A question that many of us might have thought of, but never knew whom to ask. Today, let’s try and examine this question completely and find out why nations refrain from over printing money. Let’s go step by step and derive the answer.
What is paper money?
To start with let’s look at the definition of paper money and the reason why it was originally introduced. Paper money is circulated by a country to allow its citizens to engage in transactions by using it. It is regulated mostly by the central bank of the country to ensure that cash flow is in tandem with the monetary policies.
Why did it originate?
China introduced paper money in the 7th century A.D as dealing with heavy and numerous metallic coins was getting too difficult. Traders would deposit their coins to a trustworthy party and then receive a note stating the amount of deposited money. This note can be then redeemed for money at a different time or place.
Does number of notes issued by a country depend on the reserves?
As per history of paper money like mentioned in the earlier answer, a bill is issued against the money that was deposited. Even then, the answer to this particular question is no. There is a common misconception that the country has to have gold reserves worth the money they are going to print. This is not true; the country is free to print as many notes as they want.
When does a country overprint money?
In times of recession, or economic crisis, governments overprint currency notes. This is also known as Quantitative Easing. But there is a problem attached with this solution. Excess printing will lead to inflation and in some cases hyper-inflation too.
How can printing more money lead to inflation?
The answer to this question lies in the relation between demand-price and supply-price. Generally price and demand is almost inversely proportional. If there is a high demand, prices of commodities reduce and if there is a low demand, prices increase. The case is reverse while considering the relationship between supply and price. When the prices increase, more suppliers would want to venture into the business and hence the supply will also increase. The price of a commodity is defined by its demand and supply.
So back to the same question again! How can printing more money lead to inflation?
When someone’s wallet is full of money there is a tendency to spend more as well. Suppose you have 50 rupees in your purse, you would plan your day in such a way that you only travel using public transport, but if you had a 500 Rs note, you would also consider taking a taxi or two. Now if you keep doing it for many days, you will get used to taking the taxi. For 1 rupee you will try asking more than how much it can actually fetch you. To control this buying and spending tendency, prices will have to be increased and hence inflation shoots up.

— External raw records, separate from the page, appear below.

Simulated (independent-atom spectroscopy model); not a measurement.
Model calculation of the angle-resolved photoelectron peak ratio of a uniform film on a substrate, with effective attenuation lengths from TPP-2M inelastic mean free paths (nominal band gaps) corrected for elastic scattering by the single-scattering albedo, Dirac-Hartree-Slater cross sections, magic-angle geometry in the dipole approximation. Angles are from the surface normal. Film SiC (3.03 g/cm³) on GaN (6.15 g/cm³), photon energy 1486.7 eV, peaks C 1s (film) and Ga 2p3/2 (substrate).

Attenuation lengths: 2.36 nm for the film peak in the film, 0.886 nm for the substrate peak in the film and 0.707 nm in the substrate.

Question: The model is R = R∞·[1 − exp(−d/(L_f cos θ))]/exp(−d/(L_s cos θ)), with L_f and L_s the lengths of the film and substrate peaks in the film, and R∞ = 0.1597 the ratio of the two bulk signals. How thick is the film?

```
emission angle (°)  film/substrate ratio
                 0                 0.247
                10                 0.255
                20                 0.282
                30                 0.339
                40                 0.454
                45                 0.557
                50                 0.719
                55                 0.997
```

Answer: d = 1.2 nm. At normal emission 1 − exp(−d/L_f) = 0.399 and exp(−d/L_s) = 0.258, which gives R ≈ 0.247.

Take the case if Zimbabwe, inflation shot up so much that 3 eggs would cost you 100 billion Zimbabwean Dollars. But a 100 billion Zimbabwean Dollars is only worth 15 U.S Dollars!
Now you know why printing money is no child’s play. Supply, Demand, Prices, Inflation and recession factors need to be considered while deciding on the number of paper money that needs to be printed during a particular time. You wouldn’t want inflation to rise and 3 eggs to cost you 100 billion rupees!